Sixteenth Sunday After Pentecost (A/RCL)

Romans 12.9-21

August 31, 2008

Holy Trinity, Manasquan

 

 

            Some Scripture is puzzling, and doesn’t make much sense until someone unpacks it for us, gives us deep background, explains what was going on historically when the passage was written, tells us about the author and the audience, takes us by the hand and walks us through, verse by verse.  That can be especially true of St. Paul’s writings.  He was a very bright man and loved long sentences, and didn’t have any children he’d ever needed to explain things to, so some of what he wrote is pretty dense…. That’s not true, though, of the passage from St. Paul’s letter to the Romans which is our epistle this weekend.  It is about practical love and faith in action.

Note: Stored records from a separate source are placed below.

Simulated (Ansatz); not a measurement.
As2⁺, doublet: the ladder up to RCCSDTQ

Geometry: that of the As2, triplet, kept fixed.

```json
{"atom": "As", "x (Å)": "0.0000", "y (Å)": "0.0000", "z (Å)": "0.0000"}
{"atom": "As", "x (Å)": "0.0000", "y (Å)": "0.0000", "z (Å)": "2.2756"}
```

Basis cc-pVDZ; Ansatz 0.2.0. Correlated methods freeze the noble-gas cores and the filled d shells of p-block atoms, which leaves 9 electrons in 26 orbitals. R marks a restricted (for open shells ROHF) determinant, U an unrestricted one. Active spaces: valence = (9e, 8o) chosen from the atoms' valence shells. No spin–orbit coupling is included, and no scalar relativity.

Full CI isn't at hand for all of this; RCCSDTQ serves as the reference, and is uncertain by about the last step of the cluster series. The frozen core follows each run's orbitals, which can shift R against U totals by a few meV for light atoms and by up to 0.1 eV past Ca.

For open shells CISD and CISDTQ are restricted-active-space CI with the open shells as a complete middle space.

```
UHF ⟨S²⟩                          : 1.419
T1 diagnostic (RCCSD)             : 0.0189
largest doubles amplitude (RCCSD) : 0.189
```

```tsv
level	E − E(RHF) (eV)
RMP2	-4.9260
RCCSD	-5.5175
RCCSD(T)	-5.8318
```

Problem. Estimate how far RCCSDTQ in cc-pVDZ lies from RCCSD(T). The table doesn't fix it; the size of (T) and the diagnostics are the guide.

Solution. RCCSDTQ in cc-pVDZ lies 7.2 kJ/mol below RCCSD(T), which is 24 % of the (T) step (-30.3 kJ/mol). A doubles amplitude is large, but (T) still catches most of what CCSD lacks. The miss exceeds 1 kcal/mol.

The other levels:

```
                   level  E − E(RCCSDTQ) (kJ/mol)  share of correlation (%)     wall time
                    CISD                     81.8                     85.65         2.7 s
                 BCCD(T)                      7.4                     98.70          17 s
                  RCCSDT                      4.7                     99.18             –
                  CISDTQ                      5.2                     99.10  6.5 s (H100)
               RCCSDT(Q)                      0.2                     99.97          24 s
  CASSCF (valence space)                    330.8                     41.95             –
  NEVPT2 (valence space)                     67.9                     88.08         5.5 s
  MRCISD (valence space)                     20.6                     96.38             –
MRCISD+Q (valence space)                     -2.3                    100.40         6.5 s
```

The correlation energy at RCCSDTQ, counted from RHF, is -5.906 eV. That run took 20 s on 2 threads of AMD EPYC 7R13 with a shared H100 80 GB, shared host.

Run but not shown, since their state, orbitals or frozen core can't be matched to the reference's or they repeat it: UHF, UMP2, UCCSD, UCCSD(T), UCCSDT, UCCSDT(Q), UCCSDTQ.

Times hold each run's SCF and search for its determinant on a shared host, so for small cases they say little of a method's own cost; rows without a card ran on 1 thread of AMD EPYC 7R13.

            St. Paul also wrote 1 Corinthians 13, which begins, “If I speak in the tongues of mortals and of angels, but have not love, I am a noisy gong or a clanging cymbal.”  It is nicknamed “The Ode to Love,” and is a favorite choice of brides and grooms for wedding ceremonies.  Romans 12 is not as well-known, but also qualifies as an ode to love and friendship, not just or even primarily between individuals, but also between the believing community and the world.

            The language of Scripture is beautiful, but scholars have had to translate it from the original tongue (in this case, New Testament Greek), into English.  Scholars’ work is precise, so the result is more apt to be formal than informal, “correct” instead of colloquial.  In the hope of helping this lovely passage make inroads into your heart, (and just in case you were thinking about your shopping list instead of the words of the lesson as the lector read it J) let me share Eugene Peterson’s version of Romans 12.9-21 in The Message:

Love from the center of who you are; don’t fake it.  Run for dear life from evil; hold on for dear life to good.  Be good friends who love deeply; practice playing second fiddle.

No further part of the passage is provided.